When the next president moves into 1600 Pennsylvania Avenue, a host of big challenges will be waiting: ensuring good jobs, public safety, quality education, good health care, a clean environment, and a basic infrastructure that supports economic growth and a high quality of life. A quick look at the water crisis in Flint, Michigan, provides just one inescapable signal about how important these challenges are.

At the bottom of all of these issues are three big realities. First, on anything that really matters to Americans, no level of government can escape responsibility. Second, the government has no “infrastructure” of its own to lead, manage, and support the collaboration we need. Third, the new president cannot hope to escape the political realities of failing to act or the administrative necessity of responding well. In the difficult days following Hurricane Katrina’s assault on the Gulf Coast, President George W. Bush learned these lessons all too painfully. His administration never recovered from the sense that government was too slow and too clumsy to respond.

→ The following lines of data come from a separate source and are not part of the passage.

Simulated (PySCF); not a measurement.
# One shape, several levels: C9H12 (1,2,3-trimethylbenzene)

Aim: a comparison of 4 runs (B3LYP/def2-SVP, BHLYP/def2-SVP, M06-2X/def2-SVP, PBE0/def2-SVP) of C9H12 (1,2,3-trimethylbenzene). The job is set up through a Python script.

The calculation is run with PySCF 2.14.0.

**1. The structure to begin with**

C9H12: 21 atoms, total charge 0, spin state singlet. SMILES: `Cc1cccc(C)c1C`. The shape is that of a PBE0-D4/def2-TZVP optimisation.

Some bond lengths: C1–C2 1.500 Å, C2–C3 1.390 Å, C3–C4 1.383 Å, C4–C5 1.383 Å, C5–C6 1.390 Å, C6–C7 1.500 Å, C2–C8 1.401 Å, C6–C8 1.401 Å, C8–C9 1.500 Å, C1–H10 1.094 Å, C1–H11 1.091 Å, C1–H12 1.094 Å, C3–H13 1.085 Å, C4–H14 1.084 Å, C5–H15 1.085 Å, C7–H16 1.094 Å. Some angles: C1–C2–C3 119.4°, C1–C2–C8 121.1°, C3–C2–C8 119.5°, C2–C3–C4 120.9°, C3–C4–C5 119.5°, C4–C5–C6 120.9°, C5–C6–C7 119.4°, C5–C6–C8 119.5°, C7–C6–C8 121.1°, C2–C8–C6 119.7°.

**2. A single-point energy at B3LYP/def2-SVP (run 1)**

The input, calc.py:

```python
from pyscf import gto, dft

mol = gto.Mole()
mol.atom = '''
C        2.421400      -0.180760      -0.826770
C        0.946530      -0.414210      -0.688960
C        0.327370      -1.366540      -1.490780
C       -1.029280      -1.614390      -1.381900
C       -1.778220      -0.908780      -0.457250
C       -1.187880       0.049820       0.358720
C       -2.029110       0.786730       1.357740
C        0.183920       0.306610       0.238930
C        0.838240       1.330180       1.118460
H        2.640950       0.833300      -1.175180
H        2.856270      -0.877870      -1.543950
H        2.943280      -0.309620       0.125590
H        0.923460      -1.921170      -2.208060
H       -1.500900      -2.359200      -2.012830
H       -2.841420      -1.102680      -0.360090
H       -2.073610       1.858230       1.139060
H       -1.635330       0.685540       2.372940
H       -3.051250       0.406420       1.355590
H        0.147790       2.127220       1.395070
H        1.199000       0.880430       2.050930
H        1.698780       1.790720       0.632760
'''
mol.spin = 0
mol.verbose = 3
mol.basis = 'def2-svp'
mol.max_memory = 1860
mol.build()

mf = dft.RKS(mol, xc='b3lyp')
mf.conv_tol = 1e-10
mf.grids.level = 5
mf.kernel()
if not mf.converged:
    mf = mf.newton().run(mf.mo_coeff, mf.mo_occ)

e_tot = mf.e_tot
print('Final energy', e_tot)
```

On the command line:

One senior official in the Office of Management and Budget once said, “Everyone says how important collaboration is.” He added, “Critics ask, ‘Why don’t you just do it?’” Several important steps could help the federal government do it—and do it much better. The new president ought to:

  • Transform the White House Office of Intergovernmental Affairs into a top-level center for collaborative government. Too often in the past, the office focused on state and local governments as interest groups to be managed instead of partners to be engaged.
  • Create with the Domestic Policy Council a new advisory panel, composed of representatives from the private and nonprofit sectors and from state and local governments. The group should bring the perspectives of those outside the federal government on the decisions that would prove most effective—and the steps most important to ensure effective implementation. It would be far better to plan in advance than, as is so often the case now, run afterwards to catch up to problems that didn’t have to happen.
  • Create a multi-agency workgroup within the Office of Management and Budget, as part of the Deputy Director of Management’s portfolio, to bring front-line operational debate to the top levels of the federal government’s management strategy.
  • Develop a career track within the Senior Executive Service that focuses specifically on cross-sector, intergovernmental, multi-program skills. Members of this SES track should rotate across domestic agencies and through state, local, and nonprofit partners to gain a keen sense of the operational questions. This would reduce the tunnel vision that too often afflicts top-level government management.

These steps would not only signal a fresh approach for the new administration’s collaboration strategy. They would also help sidestep at least some of the problems that inevitably will arise when the weakness of the federal government’s collaboration infrastructure rears its head in an inevitable crisis.